October 7th, 2019, 2:59 pm

Background
I have been an external supervisor at the University of Birmingham since 2014 for MSc students who research and produce a thesis in the summer months June-September. The focus is on analysing a financial model, approximate it using numerical methods and then producing working code in C++ (or Python). Summarising, students have three months to produce useful results.
We take two theses which we hope are interesting to those working in computational finance. The results in these theses can be generalised to other related problems such as:
  • The Heston model (analytical solution and Yanenko Splitting and Alternating Explicit (ADE) methods).
  • Using (Gaussian) Radial Basis Functions instead of traditional Backpropagation to compute neural network weights.
  • A mathematical, numerical and computational analysis of the Continuous Sensitivity Equation (CSE) method.
  • Parallel software design for ML/PDE applications.
A number of these methods would be at PhD level. If you have any queries, please do not hesitate to contact us.

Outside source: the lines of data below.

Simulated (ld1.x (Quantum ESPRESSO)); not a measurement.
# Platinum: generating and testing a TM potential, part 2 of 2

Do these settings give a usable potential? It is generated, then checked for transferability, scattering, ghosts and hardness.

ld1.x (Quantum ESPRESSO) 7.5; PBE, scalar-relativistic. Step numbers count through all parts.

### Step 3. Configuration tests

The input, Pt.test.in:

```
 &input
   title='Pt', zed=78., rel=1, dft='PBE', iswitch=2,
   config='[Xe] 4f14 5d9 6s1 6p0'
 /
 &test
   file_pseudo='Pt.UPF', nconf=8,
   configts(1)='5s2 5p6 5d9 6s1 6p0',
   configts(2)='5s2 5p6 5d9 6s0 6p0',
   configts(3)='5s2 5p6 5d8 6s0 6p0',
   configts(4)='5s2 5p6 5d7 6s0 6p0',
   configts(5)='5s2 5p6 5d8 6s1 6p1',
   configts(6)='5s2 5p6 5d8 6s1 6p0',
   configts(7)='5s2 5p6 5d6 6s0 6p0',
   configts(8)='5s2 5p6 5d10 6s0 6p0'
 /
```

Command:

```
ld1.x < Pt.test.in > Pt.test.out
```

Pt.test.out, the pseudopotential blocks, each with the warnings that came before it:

Daniel J. Duffy is mathematician, software designer and coach/trainer. He has a PhD from the University of Dublin, Ireland (Trinity College).


DALVIR MANDARA
This thesis is concerned with the application of artificial neural networks (ANN) to price options under the Black Scholes (BS) model and an ANN-based framework to predict implied volatility generated by the SABR stochastic volatility model. The experiments show that the ANN architecture is able to predict the price of call options under BS as well as to predict individual implied volatility and implied volatility surfaces under the normal and log-normal SABR models.
An important part in the thesis is the application of the promising image-based implicit method (Horvath et al 2019) which uses a grid of output values in contrast to traditional neural network setups in which input vectors map to a single output. The thesis discusses the benefits of this new method, learning non-linear relationships being one of them.
This thesis can be seen as a serious work on applying and integrating Machine Learning and computational finance. It is very well written and all supervisor’s suggestions were taken on board (cross-validation, K-folds, Figure 0.1) and in a timely fashion. Some of the results are original and future research is a possibility. The programming language used is Python.
The main result is to show how ML can be used for both call and put option pricing and implied volatility calculation. It is of interest to quantitative analysts and developers.


MATT ROBINSON
This thesis introduces and elaborates on how to approximate option and bond price sensitivities (Black Scholes and Cox-Ingersoll-Ross (CIR) models) in a variety of ways. In general, option price depends on time and on the underlying stock variables as well as on a number of parameters such as volatility, interest rate and strike. The rate of change of the option price with respect to these quantities is computed (in the main, the first and second derivatives).
The thesis discusses a wide range of techniques to compute sensitivities. For example, if an analytic expression for the option is known then we can differentiate the formula or we can apply the Complex Step Method (CSM) to compute the sensitivity. Another popular method is Automatic Differentiation (AD). Continuing, it is possible to discretize the PDE to compute an approximate option price as an array and from there compute option delta and gamma using divided differences or cubic splines. For other sensitivities (such as vega, for example) this approach does not work and then the Continuous Sensitivity Equation (CSE) method is used which allows us to write the sensitivity as the solution of an initial boundary value problem for a Black-Scholes type PDE. The student also discovered new research topics as the project progressed such as well-posedness of the PDEs resulting from CSE and cases in which a PDE can have multiple solutions.
The thesis is well written; the topics have been properly researched and documented. The programming language used is C++11 and the design patterns and state-of-art methods for PDE/FDM in the book Financial Instrument Pricing using C++, 2nd edition, 2018 (John Wiley) are applied and extended.
The main result is to show how PDE models can be used to calculate option sensitivities using a range of robust and accurate numerical methods.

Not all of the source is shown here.